5 Books To Read In August

These are the titles to stock your bedside table with this month

by | Aug 24, 2018 | Culture

I like ends better than beginnings. It’s why August and February are my favourite months: the last breath of summer and winter before you give up the ghost and move onto something else.

The end of summer has a romance all of its own but I often think that we don’t talk enough about how poetic the end of winter is. People shrugging off the cold to venture out again, buds poking through the dirt, sun simply doing its best from up on high. Folding up your cardigans and scarves and the odd coat for another year, packing them into a woven basket and tucking them away, out of sight and out of mind.

August is a good month to read. Ends often are. As you tie them up and prepare for something else you might find yourself with some time on your hands. If you do, pick up one of these books. They’re the best things we’ve read all month.
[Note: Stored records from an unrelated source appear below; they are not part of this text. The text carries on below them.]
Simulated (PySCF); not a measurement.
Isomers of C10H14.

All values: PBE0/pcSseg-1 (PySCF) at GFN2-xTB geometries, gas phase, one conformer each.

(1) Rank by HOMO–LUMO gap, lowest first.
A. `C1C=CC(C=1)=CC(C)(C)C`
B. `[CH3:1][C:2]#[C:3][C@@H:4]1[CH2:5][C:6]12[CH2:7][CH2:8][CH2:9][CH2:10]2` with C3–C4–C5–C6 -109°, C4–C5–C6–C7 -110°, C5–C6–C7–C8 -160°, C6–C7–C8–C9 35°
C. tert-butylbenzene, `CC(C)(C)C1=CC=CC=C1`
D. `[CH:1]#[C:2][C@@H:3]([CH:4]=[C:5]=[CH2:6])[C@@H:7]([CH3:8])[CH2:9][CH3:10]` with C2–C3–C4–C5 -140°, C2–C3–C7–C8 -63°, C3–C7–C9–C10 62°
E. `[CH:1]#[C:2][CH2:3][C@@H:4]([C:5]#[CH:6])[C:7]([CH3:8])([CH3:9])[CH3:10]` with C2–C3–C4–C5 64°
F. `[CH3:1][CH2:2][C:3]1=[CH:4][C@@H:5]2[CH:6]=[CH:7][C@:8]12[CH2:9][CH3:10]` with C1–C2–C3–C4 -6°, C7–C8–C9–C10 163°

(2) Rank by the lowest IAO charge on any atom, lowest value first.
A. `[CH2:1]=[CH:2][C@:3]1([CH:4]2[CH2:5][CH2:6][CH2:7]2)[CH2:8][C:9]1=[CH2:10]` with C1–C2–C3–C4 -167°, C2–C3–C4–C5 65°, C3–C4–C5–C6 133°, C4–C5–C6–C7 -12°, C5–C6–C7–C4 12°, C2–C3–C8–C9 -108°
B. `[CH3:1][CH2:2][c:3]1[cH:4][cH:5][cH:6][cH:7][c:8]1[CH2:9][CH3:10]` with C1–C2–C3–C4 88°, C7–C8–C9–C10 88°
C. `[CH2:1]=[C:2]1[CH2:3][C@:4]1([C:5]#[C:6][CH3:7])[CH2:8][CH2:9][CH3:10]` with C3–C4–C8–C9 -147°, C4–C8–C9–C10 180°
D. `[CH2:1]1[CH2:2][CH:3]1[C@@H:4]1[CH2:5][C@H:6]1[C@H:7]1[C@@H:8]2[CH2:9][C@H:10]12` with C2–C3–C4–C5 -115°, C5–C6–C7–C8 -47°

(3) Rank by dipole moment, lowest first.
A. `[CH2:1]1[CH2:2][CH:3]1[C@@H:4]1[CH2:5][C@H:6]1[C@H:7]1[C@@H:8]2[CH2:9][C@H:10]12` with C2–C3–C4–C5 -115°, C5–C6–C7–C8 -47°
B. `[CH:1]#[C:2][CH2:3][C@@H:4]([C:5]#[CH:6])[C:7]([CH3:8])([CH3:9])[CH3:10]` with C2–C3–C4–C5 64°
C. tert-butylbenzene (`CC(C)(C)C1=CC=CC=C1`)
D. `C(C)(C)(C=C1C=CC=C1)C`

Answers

How to be Famous (Ebury, $32.99) by Caitlin Moran

Technically speaking this is a sequel to Caitlin Moran’s riotous, uproarious How To Build A Girl, but you don’t need to have read the first one to fall in love with this book. Johanna Morrigan is a funny, filthy, furiously ambitious writer in London in the ‘90s who also happens to be desperately in love with her best friend, a successful Welsh pop star.

When a bad one night stand threatens to derail her life and her career, Jo hits back the only way she can: With her voice. This book is an ode to teenage girls and the way they love in big, messy, unbridled ways. It will make you laugh, and then, cry.

From the Corner of the Oval Office (Bantam, $35.00) by Beck Dorey-Stein

The story behind this memoir is almost too insane to be true. Beck Dorey-Stein, then aged 25, answers a Craigslist ad looking for typists at a law firm. But the ad is a cover for the real job as a stenographer in the Obama White House. Suddenly, Dorey-Stein finds herself travelling on Air Force One, partying with the Presidential staff and falling deeply and dangerously in love with one of Obama’s senior aides.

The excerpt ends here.